High school seniors bustle around their classrooms daily to go home and continue their academic work until they drop, only to repeat it the next day. They fight to keep their grades strong enough during the day and at home they busy themselves with constant homework and writing the essays their next schools require: college application supplemental essays.
While many consider the senior year to be full of leisure, seniors deal with double the work and the stress of fighting to be good enough in order to hopefully discover the college of their dreams, which will be their home for the next four years. They also have to maintain their current grades in order to make sure the aforementioned future colleges won’t rescind their acceptances.

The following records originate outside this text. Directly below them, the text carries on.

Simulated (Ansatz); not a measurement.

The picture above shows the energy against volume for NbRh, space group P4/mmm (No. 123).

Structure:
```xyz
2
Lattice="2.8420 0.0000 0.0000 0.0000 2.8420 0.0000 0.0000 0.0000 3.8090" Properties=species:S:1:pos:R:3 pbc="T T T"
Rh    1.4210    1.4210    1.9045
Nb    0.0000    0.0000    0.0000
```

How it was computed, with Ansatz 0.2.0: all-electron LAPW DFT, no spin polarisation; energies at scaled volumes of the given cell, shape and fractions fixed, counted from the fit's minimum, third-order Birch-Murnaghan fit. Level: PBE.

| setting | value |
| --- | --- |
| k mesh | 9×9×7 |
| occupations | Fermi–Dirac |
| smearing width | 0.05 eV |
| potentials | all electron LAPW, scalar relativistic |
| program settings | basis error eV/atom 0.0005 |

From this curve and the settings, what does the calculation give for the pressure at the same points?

The stress seniors face during the time of college admissions is immeasurable in comparison to their other academic years of high school. Many students stress the time when they will hear back from the school that they have dreamed of attending. Elizabeth Pelland, a senior at Canton High School, had dreamed about attending Cornell University like her older brother. Elizabeth had a support system of friends around her, reassuring her that she would be accepted into her dream school. However, on the day of Cornell’s decision release, Elizabeth did not receive the outcome she had hoped for. “It was upsetting at first. It felt like everything I had worked for had been crushed,” said Pelland. “Because I heard all my friends telling me I would get in, I started to believe I would, which only made it worse.”
Elizabeth has a story like many other high school seniors: filling their first three years of high school working tirelessly, fighting for the goal of attending a school they have their minds set on, to be able to happily submit that application they’ve been waiting for and be forced to wait even longer for the school’s decision, only to discover it may not be the outcome they looked for. The seniors are forced to reflect upon the all-nighters and the time spent studying for each quiz over the past three and a half years and wonder why their tireless work wasn’t enough for the school of their dreams. How could they have changed their course load? Maybe if they didn’t get an A- instead of an A in that one AP course? The students may begin to doubt their capabilities and intelligence.
The Hotchkiss School student, Brooke Potter, mentions the pressure she now feels to attend a college deemed “prestigious” enough for her peers. Many students’ stress is doubled by the pressure of others. Whether it’s from their parents or peers the pressure placed on students can seem crushing. “Here, it’s considered failing if your school has over a 20% acceptance rate,” noted Potter. “During admissions season, there are rooms in our library with psychologists in them to help the seniors talk through their stress. The rooms are always busy.” The weight of decisions and attending a college perceived to be prestigious is suffocating for many seniors, including Potter, who mentions she has found herself, since being around the peers at her school, feeling more pressure to attend a school that would satisfy the expectations of others.
For those who crumble from the pressure, they may be facing what has been deemed “senioritis.”S enioritis, according to the University of South Florida, is the “mental and emotional fatigue that can lead to procrastination, disengagement, and a decline in academic performance.” Many seniors begin to feel indifference or even anger towards their schools and school work as they wait to receive their diploma and cross the finish line, while fighting to keep going with the weight of their coursework bearing down on their backs.
Senioritis is not without its consequences, however. Senioritis, as mentioned on the official College Board Website, may cause the schools where the student is already an accepted applicant to rescind their offer. Admissions officers do not receive the student’s final grades until June or July; therefore, the student may not know that the school they worked to attend had decided they no longer belong at their university until it’s too late for them to go back and ask for extra credit assignments to make up for the failing grade. Many students also feel the burden of financial pressures during this time, trying to figure out how to pay for a college that costs $70,000 per year. Falling grades due to senioritis may result in colleges taking away academic scholarships and altering their financial aid packages, increasing the already steep tuition even higher.
Instead of it being a carefree time at the end of a high school career, senior year can bring innumerable causes of stress: college applications, admissions, maintaining a certain GPA, pressures from others to succeed, financial stress of high-costing schools, and so much more. Students like Elizabeth Pelland and Brooke Potter are two of the millions of students trying to deal with the stress of finding where they’ll be for the next four years, and how they’ll get there.